Fin panel favours more state share in tax revenue

Written by Surabhi Rastogi | Surabhi | New Delhi | Updated: Jan 1 2010, 03:45am hrs
The Thirteenth Finance Commission, which submitted its report to President Pratibha Devisingh Patil on Wednesday, has recommended increasing the share of states in the Centres tax revenues and returning to the Fiscal Responsibility and Budget Management (FRBM) Act targets by 2015.

Vijay Kelkar, chairman Thirteenth Finance Commission said on Wednesday, We had been asked to suggest new path for fiscal consolidation...we have recommended fiscal path for the next five years (2010-15). While he did not elaborate on the recommendations, he said the report dealt with sharing of tax revenue between centre and states, distribution of funds among states and support to local bodies.

Finance minister Pranab Mukherjee said the recommendations of the 13th Finance Commission would be getting reflected in the 2010-11 budget. The Finance Commission report assumes significance in view of the ongoing reforms in indirect and direct taxes, which will have a bearing on the tax collections. The report, after being adopted by the Cabinet, will be tabled in Parliament.

The finance panel led by former finance secretary Vijay Kelkar was set up in November 2007 to suggest devolution of tax receipts between the Centre and the states, assess the impact of the goods and services tax on trade and industry as well as look into the need to manage the environment. It was later also given the mandate to work out a new roadmap for fiscal consolidation for the Centre.

States may be allocated about 5% more than their current share in the Centres tax revenues, a senior government official said. Under the current devolution formula, states receive 30.5% or Rs 1.64 lakh crore in a year.
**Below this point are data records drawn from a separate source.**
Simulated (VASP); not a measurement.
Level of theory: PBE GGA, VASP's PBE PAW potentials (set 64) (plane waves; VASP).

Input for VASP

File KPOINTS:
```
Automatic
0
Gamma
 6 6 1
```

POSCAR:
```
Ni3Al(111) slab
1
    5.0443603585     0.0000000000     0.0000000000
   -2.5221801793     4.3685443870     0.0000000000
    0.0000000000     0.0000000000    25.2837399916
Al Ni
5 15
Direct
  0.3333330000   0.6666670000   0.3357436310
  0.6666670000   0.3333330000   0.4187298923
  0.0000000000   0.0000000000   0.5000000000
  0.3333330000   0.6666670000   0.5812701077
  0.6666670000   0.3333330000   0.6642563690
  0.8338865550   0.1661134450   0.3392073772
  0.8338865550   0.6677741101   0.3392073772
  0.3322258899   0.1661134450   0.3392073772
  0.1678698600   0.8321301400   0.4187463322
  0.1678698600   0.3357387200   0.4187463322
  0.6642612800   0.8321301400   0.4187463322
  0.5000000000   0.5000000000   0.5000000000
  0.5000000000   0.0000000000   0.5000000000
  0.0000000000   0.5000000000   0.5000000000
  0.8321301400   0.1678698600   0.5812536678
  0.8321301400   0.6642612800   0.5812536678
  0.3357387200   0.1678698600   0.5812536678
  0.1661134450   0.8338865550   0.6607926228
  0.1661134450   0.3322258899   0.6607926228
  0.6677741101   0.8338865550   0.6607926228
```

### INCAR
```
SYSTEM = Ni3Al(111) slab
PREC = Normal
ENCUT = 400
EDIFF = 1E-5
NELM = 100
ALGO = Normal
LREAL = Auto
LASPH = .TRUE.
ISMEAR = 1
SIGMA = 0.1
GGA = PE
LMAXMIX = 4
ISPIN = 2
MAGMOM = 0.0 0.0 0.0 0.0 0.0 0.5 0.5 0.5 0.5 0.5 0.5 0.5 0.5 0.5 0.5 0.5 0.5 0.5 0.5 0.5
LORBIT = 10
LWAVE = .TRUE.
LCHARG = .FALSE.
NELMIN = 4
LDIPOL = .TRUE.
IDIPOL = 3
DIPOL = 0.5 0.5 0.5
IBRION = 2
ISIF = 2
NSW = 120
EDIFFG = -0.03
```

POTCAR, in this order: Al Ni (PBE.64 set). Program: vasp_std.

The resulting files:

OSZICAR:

The empowered committee of state finance ministers had asked the Thirteenth finance panel to increase their share in the divisible pool of central taxes to 50% as they had to shoulder a large part of the expenditure on development and administration. Further, they had argued that the implementation of the recommendations of the Sixth Pay Panel would burn a deep hole in their pockets.

The Kelkar led panel is also understood to have recommended that the Centre should return to the FRBM targets by 2015. Under the FRBM Act, the Centre had to wipe out its revenue deficit by 2009 while the fiscal deficit had to be trimmed to 3% of the GDP. But thanks to the additional public spending because of the economic slowdown, the targets had to be deferred.